Ohio governor pushes to strengthen background checks after Dayton shooting

He is calling for more information to be added to the system.

August 28, 2019, 1:47 PM

Ohio officials are pushing to strengthen the state and federal background check systems in an effort to stop people from getting guns when they have outstanding violent warrants.

Gov. Mike DeWine announced Wednesday that he will be putting a proposal forward to the state’s general assembly to mandate that arrest warrants and protective orders must be put in the background check system moving forward.

"The state and federal background check systems are only as good as the information put into them," DeWine said.

The move comes three weeks after a deadly mass shooting in downtown Dayton left nine dead and dozens injured.

DeWine was initially criticized immediately after the shooting, when his first comments just hours after the tragedy were interrupted by calls from hecklers for the governor to "do something!"

On Aug. 6, two days after the shooting, he announced 17 measures aimed at curbing future shootings. He said that the latest proposal to strengthen background checks would be submitted to the state's general assembly along with the earlier measures.

He said many citizens would likely be surprised that those factors were not already required to be a part of the background check system.

"Tragically it is not," he said. "It is time for us to change that."

Ohio Governor Mike DeWine speaks at a press conference on improving background checks for firearm purchases, Aug. 28, 2019.
WSYX

Examples of the violent criminal arrest warrants that are not currently required to be entered into the background check system in Ohio’s Law Enforcement Automated Data System (LEADS) include domestic violence, stalking, and sexual assault. The Ohio Warrant Task Force also identified and earlier this year recommended that warrants for 28 serious crimes – including murder, kidnapping, and rape – be entered into the LEADS and National Crime Information Center (NCIC) systems.

DeWine used an example of the deadly shooting at a church in Sutherland Springs, Texas, where the suspect’s history of domestic violence had not been entered into the National Instant Criminal Background Check System (NICS), allowing him to purchase a firearm. That November 2017 shooting resulted in the deaths of 26 victims.

"When critical information is missing bad things happen," DeWine said.

The task force found that there were more than 500,000 open arrest warrants in the state but in March 2019, only 217,000 of those were in the state’s LEADS system, DeWine said at a news conference Wednesday. Of those 217,000, only 18,117 warrants were in the NCIC which is one of the systems that the FBI uses in conducting NICS background checks at the federal level.

"When a [gun] dealer calls NICS for a background check, they depend on that information... to be accurate and complete and when it is not the system is failing these business owners and certainly is failing the public as well," DeWine said at the news conference.

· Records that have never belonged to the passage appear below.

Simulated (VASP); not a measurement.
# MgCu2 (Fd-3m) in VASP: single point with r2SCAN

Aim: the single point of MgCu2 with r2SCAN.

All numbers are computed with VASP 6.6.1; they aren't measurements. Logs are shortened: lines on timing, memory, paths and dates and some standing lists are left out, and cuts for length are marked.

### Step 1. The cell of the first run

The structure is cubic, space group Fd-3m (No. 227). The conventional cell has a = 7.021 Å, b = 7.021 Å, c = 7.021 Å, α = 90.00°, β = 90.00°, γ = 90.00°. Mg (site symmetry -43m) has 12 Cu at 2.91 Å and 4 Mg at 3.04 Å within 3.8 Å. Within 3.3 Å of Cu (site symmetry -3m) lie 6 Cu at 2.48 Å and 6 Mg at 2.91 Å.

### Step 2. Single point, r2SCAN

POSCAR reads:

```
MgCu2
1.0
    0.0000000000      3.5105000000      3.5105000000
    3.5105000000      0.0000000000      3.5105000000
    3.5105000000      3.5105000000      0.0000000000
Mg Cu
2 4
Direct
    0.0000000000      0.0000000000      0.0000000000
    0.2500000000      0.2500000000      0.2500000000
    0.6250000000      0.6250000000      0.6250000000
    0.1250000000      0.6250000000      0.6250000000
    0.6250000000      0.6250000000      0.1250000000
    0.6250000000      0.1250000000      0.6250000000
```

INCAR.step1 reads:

DeWine conceded that even with the changes to the background check system and the various other proposals that he has put forward in the wake of the Dayton shooting, it is impossible to say "that we will never have tragedies in the future, but what we can say is that each one will help. Each one will make Ohioans safer."

"We have to take a holistic approach. Each one of these things that we have talked about has been thought out," DeWine said.